© The Associated Press/Extraordinary Chambers in the Courts of Cambodia/Nhet Sok HengFormer Khmer Rouge S-21 prison commander Kaing Guek Eav, also known as Duch, greets judges on his arrival in the courtroom for a session of U.N.-backed tribunal in Phnom Penh, Cambodia, as the court gives verdict on appeal filed by Duch against his conviction Friday, Feb. 3, 2012.
A U.N.-backed tribunal's Supreme Court lengthened the sentence for the Khmer Rouge's chief jailer to life imprisonment on Friday because of his "shocking and heinous" crimes against the Cambodian people.
The surprise ruling increased a lower court's 19-year sentence for Kaing Guek Eav, known as Duch. Prosecutors had appealed the sentence as too lenient, and outraged survivors had feared the man who oversaw the torture and killing of thousands could one day walk free.
Duch was the first defendant to be tried by the tribunal. He was commander of Phnom Penh's top-secret Tuol Sleng prison, code-named S-21. He admitted to overseeing the torture of his prisoners before sending them for execution at the "killing fields."
A coalition of 23 local civic groups, the Cambodian Human Rights Action Committee, welcomed Friday's decision and said Duch's victims had finally received justice.

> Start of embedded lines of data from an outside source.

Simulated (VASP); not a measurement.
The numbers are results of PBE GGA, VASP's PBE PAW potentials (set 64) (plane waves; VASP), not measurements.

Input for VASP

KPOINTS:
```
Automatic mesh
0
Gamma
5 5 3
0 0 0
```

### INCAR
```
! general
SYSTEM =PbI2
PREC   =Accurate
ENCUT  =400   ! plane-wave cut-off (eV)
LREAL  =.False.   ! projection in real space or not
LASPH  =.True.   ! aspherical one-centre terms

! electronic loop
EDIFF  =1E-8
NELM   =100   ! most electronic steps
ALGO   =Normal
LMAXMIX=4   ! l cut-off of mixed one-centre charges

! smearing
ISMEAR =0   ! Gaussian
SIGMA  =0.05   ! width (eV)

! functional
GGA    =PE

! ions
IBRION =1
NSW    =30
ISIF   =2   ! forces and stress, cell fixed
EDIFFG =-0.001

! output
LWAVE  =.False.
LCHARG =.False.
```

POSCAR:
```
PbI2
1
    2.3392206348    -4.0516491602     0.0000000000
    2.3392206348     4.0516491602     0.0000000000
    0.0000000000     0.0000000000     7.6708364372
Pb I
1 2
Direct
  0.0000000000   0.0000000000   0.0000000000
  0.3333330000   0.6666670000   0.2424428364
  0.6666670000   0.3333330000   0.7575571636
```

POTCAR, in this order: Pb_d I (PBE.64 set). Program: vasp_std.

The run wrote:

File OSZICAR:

In July 2010, the tribunal's lower court convicted Duch (pronounced DOIK) of war crimes, crimes against humanity, torture and murder.
He was sentenced to 35 years in prison but had 16 years shaved off for time served and other technicalities. The sentence was appealed both by prosecutors, who called for life imprisonment, and by Duch, who argued it was too harsh because he was merely following orders.